This homily for the Third Sunday of Lent is based on John 4:5-42.
Today’s Gospel gives us a strange little story. Jesus stops by a well while his disciples are off doing errands, and a Samaritan woman emerges to draw some water from the well. She probably eyes him cautiously. “A Jew,” she warns herself, quickly looking away. And then just when she least expects it, she hears the stranger address her: “Give me a drink.”
A modern reader like myself is shocked. “Really, Lord? Not even a ‘please’?” To our ears, Jesus’ statement grates like a terse command. The Samaritan woman is also shocked–but for an entirely different reason. She looks at Jesus and asks, “How can you, a Jew, ask me, a Samaritan woman, for a drink?”
You see, at that time, due to their religious disagreements, Jews kept away from Samaritans for fear that they would be contaminated. But here Jesus breaks that cultural barrier, shocking the woman. So, how could he? Well, it’s the kind of thing the Lord does: break down walls.
A lot more goes on in this story, and so much more can be said, but I’m stuck with the Samaritan woman’s question. I’m stuck because it is a familiar question, a question similar to different versions of a question I’ve heard myself ask the Lord countless of times: “How can you, the Son of God, ask me, a sinner for…?”
The feeling is probably best described as a mix of incredulity and awe. It’s hard to believe someone like Jesus would ask me–of all people–for something. Yet that’s what the Lord does. He counts on us to do the work and to make the difference. Remember, the first thing he did when he launched his public ministry was to recruit disciples. He didn’t need to, when you think about it. He could have done the whole thing all by his omnipotent self, but he chose otherwise. His reason for doing so has more to do with us than with him. It’s our need that he’s thinking of–our own need for salvation, our own need to be part of something greater, our own need to have to make the free choice to be part of that.

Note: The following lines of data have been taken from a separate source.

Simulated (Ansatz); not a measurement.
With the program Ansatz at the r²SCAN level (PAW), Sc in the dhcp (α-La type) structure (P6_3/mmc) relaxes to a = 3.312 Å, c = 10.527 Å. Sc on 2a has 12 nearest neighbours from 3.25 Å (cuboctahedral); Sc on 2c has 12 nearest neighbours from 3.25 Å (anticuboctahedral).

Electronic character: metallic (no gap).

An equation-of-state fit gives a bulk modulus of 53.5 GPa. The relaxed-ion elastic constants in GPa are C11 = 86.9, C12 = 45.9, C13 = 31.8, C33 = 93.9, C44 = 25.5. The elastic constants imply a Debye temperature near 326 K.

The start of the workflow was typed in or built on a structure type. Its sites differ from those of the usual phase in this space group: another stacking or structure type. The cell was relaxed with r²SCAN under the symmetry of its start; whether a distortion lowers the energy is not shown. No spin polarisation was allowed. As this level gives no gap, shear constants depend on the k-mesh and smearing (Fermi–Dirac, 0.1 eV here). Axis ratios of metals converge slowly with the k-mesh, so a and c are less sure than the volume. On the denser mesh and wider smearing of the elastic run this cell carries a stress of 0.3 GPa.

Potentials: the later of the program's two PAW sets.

That’s exactly what happens in his conversation with the Samaritan woman. By asking her for a drink, what he has in mind is not his own need, but hers: her need for living water, the kind that only he can furnish.
So today is a good time to ask ourselves: “What is the Lord asking from me?” It may be some kind of project that can help other people. Or it may be as simple as reaching out to someone around us whose life is submerged in loneliness and pain. Or it may be as simple as just making the right choices in our lives.
Realizing what the Lord asks of us, perhaps we can feel our hearts brim over with incredulity and awe, and we too may ask him, “How can you, my Lord, ask me, a sinner, for something like this?” But remember, whenever the Lord asks us for something, what he has in his mind is our own need.